By ZEINAB NAJM
Times-Herald Newspapers
DEARBORN — The retransformation continues in downtown west Dearborn with Ford Motor Co’s. investment to develop office and retail space at the former Wagner Hotel.
The $60 million Wagner Place project will impact two blocks filled with vacant buildings creating a “unique urban development featuring outdoor green space, first-floor retail stores and top-level offices for up to 600 Ford employees,” according to a Ford Land press release.
The former Kiernan’s Steakhouse was demolished this month, but the former Wagner Hotel, at Michigan Avenue and Monore, will remain intact.
Under their $60 million plan, the building “will maintain its historic facade and be renovated into retail and office space as part of the planned development,” the press release read.
“Wagner Place will be beneficial both to the community as well as Ford employees,” Ford Land CEO and chairwoman Donna Inch said. “It is part of the company’s overall Dearborn campus transformation plan as Ford expands to be an auto and mobility company and recruits a new generation of talented workers.”
Work on Wagner Place is scheduled for completion by mid-2018. Aiding in the project, the city of Dearborn plans to build a new public parking structure. The Michigan Strategic Fund announced it will give the city a $3 million performance-based grant to construct the 373-space parking structure.

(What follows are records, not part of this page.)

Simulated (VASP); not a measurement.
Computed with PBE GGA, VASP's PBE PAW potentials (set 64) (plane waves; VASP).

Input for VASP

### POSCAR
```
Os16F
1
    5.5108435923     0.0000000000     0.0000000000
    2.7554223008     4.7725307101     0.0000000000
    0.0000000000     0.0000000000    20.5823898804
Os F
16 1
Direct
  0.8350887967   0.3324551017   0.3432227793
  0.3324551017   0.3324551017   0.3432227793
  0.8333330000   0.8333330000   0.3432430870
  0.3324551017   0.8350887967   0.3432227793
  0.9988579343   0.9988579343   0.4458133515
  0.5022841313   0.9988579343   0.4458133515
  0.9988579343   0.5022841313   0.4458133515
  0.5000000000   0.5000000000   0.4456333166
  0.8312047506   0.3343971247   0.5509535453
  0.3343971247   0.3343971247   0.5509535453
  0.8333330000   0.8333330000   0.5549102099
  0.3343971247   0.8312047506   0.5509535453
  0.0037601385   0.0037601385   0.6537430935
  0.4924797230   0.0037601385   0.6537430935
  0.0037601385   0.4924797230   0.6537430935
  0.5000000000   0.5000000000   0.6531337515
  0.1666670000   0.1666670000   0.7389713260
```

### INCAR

“Dearborn will invest $8 million through bond financing to build the parking deck, in addition to the $3 million awarded from the state,” a Michigan Strategic Fund press release read. “The city will also bond for $7 million in utility improvements and streets scaping in connection with the project.”
Planned designs for the new buildings will allow for wider sidewalks and additional features to make the area more pedestrian-friendly because they will be built further from the street.
“We’re grateful for the state’s partnership in this critical development, and for Ford’s ongoing commitment to the city of Dearborn, even beyond its traditional campuses,” Mayor John O’Reilly Jr. said in a press release. “This transformative project has all the key components we’ve been pursuing as Dearborn looks to the future. It respects our heritage while moving our community forward in energizing ways.”
This Wagner Place project and downtown west Dearborn development are all part of Ford’s $1.2 billion campus transformation plan.
A research and engineering center, a second campus near its current headquarters, and a product campus are scheduled to be completed by 2026.
Upon its completion, Ford will move 30,000 employees currently in 70 buildings to the new campus locations.